Table 3: Regression Analyses

Factors

Industry Export Performance

Firm Export Performance

R2

S.E

β

t-value

p-value

R2

S.E

β

t-value

p-value

Inter-firm collaboration

0.10

0.05

0.17

5.73

<0.001

0.20

0.043

0.25

9.76

<0.001

Firm export performance

0.19

0.036

0.32

10.14

<0.001

--

--

--

--

--

For fourth condition, multiple regression analysis was done. Three models were tested. Model-I illustrated the impact of inter-firm collaboration on industry export performance. Controlled variables were added in model-II whereas in model-III mediating variable i.e. firm export performance was added.

Table 4: Mediating effects of FEPamong IFC as well as IEP

Model – I

β (SE)

Model – II

β (SE)

Model – III

β (SE)

Independent construct:

IFC

0.10** (0.05)

0.12** (0.051)

0.05 (0.47)

Control Variables:

Firms’s Age

0.07 (0.087)

0.030 (0.050)

Number of employees

0. 09 (0.032)

0.09 (0.028)

Sales turnover (Annual)

0.14* (0.21)

0.05* (0.087)

Mediating Variable:

FEP

0.26** (0.024)

(Note:** p < .001; * p < .01 (two-tailed test) )

IFC (Inter-firm collaboration), FEP (Firm export performance), and IEP (Industry exportperformance).

In model-I, as shown in Table 4, inter-firm collaboration has a significant effect on industry export performance (β=.10, SE=0.05) and when the controlled variables were entered in the same relationship in model-II, the relationship remained significant (β=.12, SE=0.051). In model-III, firm export performance was introduced as a mediating variable which resulted in turning the association of inter-firm collaboration and industry export performance to insignificant (β=.0.05, SE=0.47) whereas the association among firm export performance as well as industry export performance was established as significant (β=.0.26, SE=0.024). This confirmed that firm export performance fully mediates the association between inter-firm collaboration and industry export performance. Thus, H4 is accepted.

As Baron and Kenny 4 step method only depicts the occurrence of mediation and does not predict its strength, so normal test method advocated byPreacher and Hayes (2008) was utilized to calculate the size along with the strength of the indirect effect. The results of the Preacher and Hayes approach (Z = 3.09, and p<0.001) confirmed the indirect effect that is (0.22-0.06=0.16).

DISCUSSION

Exporting is an important element of any economy, and it is considered an essential element for the country’s economic development. Export growth brings stability to the economy, enhances the rate of growth of the economy, and positively affects income distribution in the country (Chen & Feng, 2000; Erdoğan, Yıldırım, & Gedikli, 2020). Besides the economy, export is also essential for industry and firms, and for this reason, export growth is kept as a top priority by all the countries. The SME sector is an important contributor to exporting as most of the goods manufactured in developing countries like Pakistan are by SMEs (Kureshi, Mann, Khan, & Qureshi, 2009). However, it is difficult for the majority of resource-constrained SMEs to enter the export market on their own; therefore, it was important to study the influence of inter-firm collaboration of SMEs upon individual firms and industries.
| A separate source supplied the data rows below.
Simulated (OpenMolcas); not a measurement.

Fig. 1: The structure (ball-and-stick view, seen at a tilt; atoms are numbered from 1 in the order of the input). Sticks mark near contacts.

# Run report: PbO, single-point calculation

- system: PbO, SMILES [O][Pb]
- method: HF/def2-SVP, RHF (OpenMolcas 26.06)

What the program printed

All the proposed relationships between inter-firm collaboration, firm export performance, and industry export performance were found to be significant. Thus, this study offers important research findings. Firstly, this study empirically proved that inter-firm collaboration has a positively significant relationship with IEP, consistent with the findings of previous studies. (Adomako et al., 2021; Manolova, Manev, & Gyoshev, 2010; Tomiura, 2007). Secondly, it confirms that inter-firm collaboration positively impacts firm export performance. In current literature, similar results were also found by other researchers in the past (Siddharthan & Nollen, 2004; Sung, Soh, & Park, 2022). So, it can be concluded that inter-firm collaboration improves the firm as well as industry export performance. The third important finding of this research is that the firm export performance improves the overall industry export performance and the association between inter-firm collaboration and industry export performance is positively mediated through firms’ export performance. No such results were reported by any previous studies. The research aimed to find out the benefits of inter-firm collaboration in enhancing export performance of SMEs. The study found that inter-firm collaboration enables the firm to enhance its exports as well as industry exports. SMEs are a significant part of the economy for employment generation, accelerated learning, and enhanced economic growth; and their collaboration to increase exports positively adds to their role in economic growth.

Theoretical and practical implications

This research has some important theoretical addition. This research adds to Resource Base View (RBT) theory. In earlier studies, internal resources, as well as the capabilities of firms, were mostly considered as a foundation for the accomplishment of competitive advantage; however, in some studies, external resources owned by collaborating firms are also considered as a source of competitive advantage (Lavie, 2006; Paladino, Widing, & Whitwell, 2015). This study focused on the use of external resources for enhancing firm and industry exports. The development of this model adds to the prevailing theory through advocating suggestions to enhance the firm and industry export. The methodology used in this research is distinct as this research is based on quantitative evidences while most of the existing studies used qualitative methods to develop the model or to test the model(s).

The results of current research confirmed that inter-firm collaboration improves firm as well as industry exports for SMEs. This knowledge can be utilized by managers/owners of SMEs to enhance their export performance. The finding of this study can also be utilized by policymakers at the government level to reduce the balance of payment problem for developing countries like Pakistan. Government agencies can also use the findings of this research for developing programs to train owners/managers to create inter-firm collaboration so that the resources and knowledge are shared to increase exports.

Limitations

There are few limitations of the study. This research developed and tested a model having a single independent, dependent, and mediating variable. Adding more independent, dependent, mediating, or/and moderating variable(s) like ‘government support’, ‘export market orientation’, and ‘firm age’ etc. can make this model more comprehensive. It has used a self-reported questionnaire. Designing a study based on collecting data from different sources will also make this study more comprehensive. The data of the research was collected from SMEs only and hence cannot be generalized to all sectors.

Conclusion

The study examined the impact of inter-firm collaboration on industry export performance in Pakistani SMEs while evaluating the mediating role of forms export performance. The results revealed that when firms collaborate with each other, industry export performance is enhanced. The study also proved that export performance acts as a mediator between inter-firm collaboration and industry export performance. The success of inter-firm cooperation in boosting industry export performance depends on the individual export performance of the participating enterprises as well. The study is useful in understanding the variables of the study as well as their relationships. It guides the management of SMEs to utilize the opportunities of collaboration for enhancing export performance.

CONFLICT OF INTEREST

The authors have no conflict of interest.